Autumn Dinsmore, 16, of Warren, picks summer squash at Erickson Fields Preserve in Rockport on Tuesday, Aug. 23, 2011. By 10 a.m. Dinsmore and the three other teens who work for Maine Coast Heritage Trust picked 280 pounds of squash.
Autumn Dinsmore, 16, of Warren, picks summer squash at Erickson Fields Preserve in Rockport on Tuesday, Aug. 23, 2011. By 10 a.m. Dinsmore and the three other teens who work for Maine Coast Heritage Trust picked 280 pounds of squash. Buy Photo

ROCKPORT, Maine — It was a squash day. Every day this week likely will be a squash day for four teenagers working on a farm for the Maine Coast Heritage Trust.

The land trust nonprofit is in its second year of its Teen Agriculture program, which grows new farmers on the old, conserved farm land, according to the programs coordinator, Heather Halsey. The program pays the young people to grow food from seed to harvest. The nonprofit then delivers all of the food to Good Shepard Food Bank.

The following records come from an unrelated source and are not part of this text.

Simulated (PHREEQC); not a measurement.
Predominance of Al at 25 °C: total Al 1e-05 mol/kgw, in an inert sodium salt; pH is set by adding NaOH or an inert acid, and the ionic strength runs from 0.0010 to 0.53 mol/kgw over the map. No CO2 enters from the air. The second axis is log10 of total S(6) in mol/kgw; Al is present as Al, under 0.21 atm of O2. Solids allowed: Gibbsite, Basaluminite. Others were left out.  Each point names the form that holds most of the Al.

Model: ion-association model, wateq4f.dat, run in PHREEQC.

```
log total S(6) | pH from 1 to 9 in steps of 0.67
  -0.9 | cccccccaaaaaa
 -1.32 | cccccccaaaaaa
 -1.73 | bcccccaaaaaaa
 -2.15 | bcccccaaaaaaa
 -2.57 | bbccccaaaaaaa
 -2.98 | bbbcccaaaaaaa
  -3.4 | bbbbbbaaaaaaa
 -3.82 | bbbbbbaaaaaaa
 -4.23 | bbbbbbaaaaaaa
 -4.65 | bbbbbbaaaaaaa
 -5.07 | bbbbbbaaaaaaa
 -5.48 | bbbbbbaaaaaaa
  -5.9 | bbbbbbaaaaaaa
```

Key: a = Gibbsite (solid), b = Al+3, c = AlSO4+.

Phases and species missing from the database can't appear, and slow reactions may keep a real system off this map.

By 10 a.m. on Tuesday, the teens had cut 280 pounds of squash off their stems, brought them down a hill to a shed, weighed them and placed them in buckets at Erickson Fields Preserve on Route 90.

This is one of their cash crops. The revenue doesn’t totally support the program, which also needs help from grants and donors.

The program donates potatoes, peppers, radishes and about 10 other types of vegetables to the food bank, which distributes the fresh vegetables to pantries all over the state. But for squash, cucumbers, carrots and tomatoes, the food bank will pay the Teen Agriculture program. The more squash, the better.

“Those are huge!” said Halsey as one of her workers triumphantly lifted a massive summer squash over her head, as if she were bench pressing the vegetable. The squash was at least twice the size of the teen’s arm. “We last picked on Thursday,” Halsey said. The squash grew mammoth in the worker’s four-day respite from those rows.

All of the vegetables on the one-third-of-an-acre farm are grown organically. The land has always been farmed, Halsey said.

“It’s some of the best soil in Maine,” Halsey said, scooping a handful of crumbly, chocolate-brown sandy loam dirt.

The land trust bought the old 93-acre farm in 2008. Most of the farm is hayed to feed Belted Galloway cows at another conserved farm in Rockport, but one corner of it is dedicated to farming, and the four teenagers and Halsey are the ones responsible for it. The young people are there eight hours a day, four days a week all summer and then part-time through October. The teenagers are responsible for planning, planting, maintaining and picking the field.

“This is part of the educational aspect of what Maine Coast Heritage Trust is doing. We’re growing new farmers and we try to connect people with land. It’s good to start them early to learn about conservation. These teens are forming this into their identity,” Halsey said.

For the most part, Halsey leaves the three girls and one boy alone. She will spend a couple hours a day helping them make a work plan and then begin the day’s work, but after that, they’re on their own.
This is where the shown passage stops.